- How did the U.S. men’s national team play against Saudi Arabia in their final game before the World Cup? Let’s talk about that
Let’s talk about USMNT 0-0 Saudi Arabia, shall we?
I’m sharing my quick thoughts on the United States’ last match before the World Cup in the form of answers to five specific questions. We’ll also have a more detailed piece out soon on some of the key tactics, performances, and takeaways from the game.
Here we go.
WHAT’S YOUR ONE SENTENCE REACTION TO THAT GAME?
The U.S. look uninspired ahead of their first World Cup game in almost a decade.
CAN YOU GIVE ME A LITTLE MORE THAN THAT?
Compared to Japan, Saudi Arabia posed a very different challenge for the United States.
After dominating the ball for the opening 10 minutes, Saudi Arabia shifted to a lower defensive block, with plenty of space behind their backline. The U.S. weren’t under a ton of pressure on the ball, outside of occasional short spells. They had time and space to make decisions – and they made some fine decisions in this game. But they still had trouble creating chances.

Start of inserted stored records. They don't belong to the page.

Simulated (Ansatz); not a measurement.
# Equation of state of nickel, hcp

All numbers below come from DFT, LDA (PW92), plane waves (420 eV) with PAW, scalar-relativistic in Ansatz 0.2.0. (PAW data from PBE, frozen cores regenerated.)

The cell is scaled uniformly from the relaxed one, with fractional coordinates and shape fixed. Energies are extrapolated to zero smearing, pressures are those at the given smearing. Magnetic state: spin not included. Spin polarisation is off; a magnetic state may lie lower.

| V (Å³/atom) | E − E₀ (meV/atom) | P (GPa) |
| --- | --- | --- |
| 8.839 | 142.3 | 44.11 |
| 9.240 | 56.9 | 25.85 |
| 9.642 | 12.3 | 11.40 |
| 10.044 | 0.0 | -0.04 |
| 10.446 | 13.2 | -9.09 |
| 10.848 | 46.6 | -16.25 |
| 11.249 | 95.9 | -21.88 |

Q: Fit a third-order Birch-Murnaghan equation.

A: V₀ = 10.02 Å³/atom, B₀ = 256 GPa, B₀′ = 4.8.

It wasn’t a terrible performance from the United States, but failing to impose themselves on one of the weakest teams who will be at the World Cup is a troubling sign.
Reyna coming off after 30 minutes with muscle tightness didn’t help things, either. Gregg Berhalter subbed on Paul Arriola in Reyna’s place and the U.S. struggled to build and pick their opponents apart with technically challenged players in every line of their 4-3-3 shape.
WHOSE STOCK IS UP FOR THE WORLD CUP?
Aaron Long and DeAndre Yedlin.
Hear me out. I don’t think Long or Yedlin played well against Saudi Arabia. Yedlin, in particular, stood out to me as being poor on the right side. But, the fact that Yedlin and Sergiño Dest started in the two fullback spots over Joe Scally (who played well in his minutes off the bench at right back) and Sam Vines is telling. And the fact that Long started over Erik Palmer-Brown and Mark McKenzie simply confirms what Berhalter already told us with his initial roster announcement for September.
Long is going to the World Cup. And Yedlin is, too.
WHO PLAYED POORLY?
I mentioned Yedlin already, so I’ll switch over to Kellyn Acosta here. Playing on the right side of central midfield, Acosta added very, very little for the United States against Saudi Arabia.
Based off of what we’ve seen from Acosta in the past, he’s not a good fit for one of Berhalter’s dual No. 8s against a more compact defense. He lacks the on-ball quality to really help the USMNT break teams down.
DID BERHALTER USE ANY NEW TACTICS?
Nothing new in this game.
The USMNT used a 4-3-3 in defense, trying to funnel Saudi Arabia’s possession into wide areas before trapping on the wing. We saw a 4-3-3 in possession, too, with a slight imbalance as Weston McKennie pushed forward and targeted space in behind the opposition’s backline.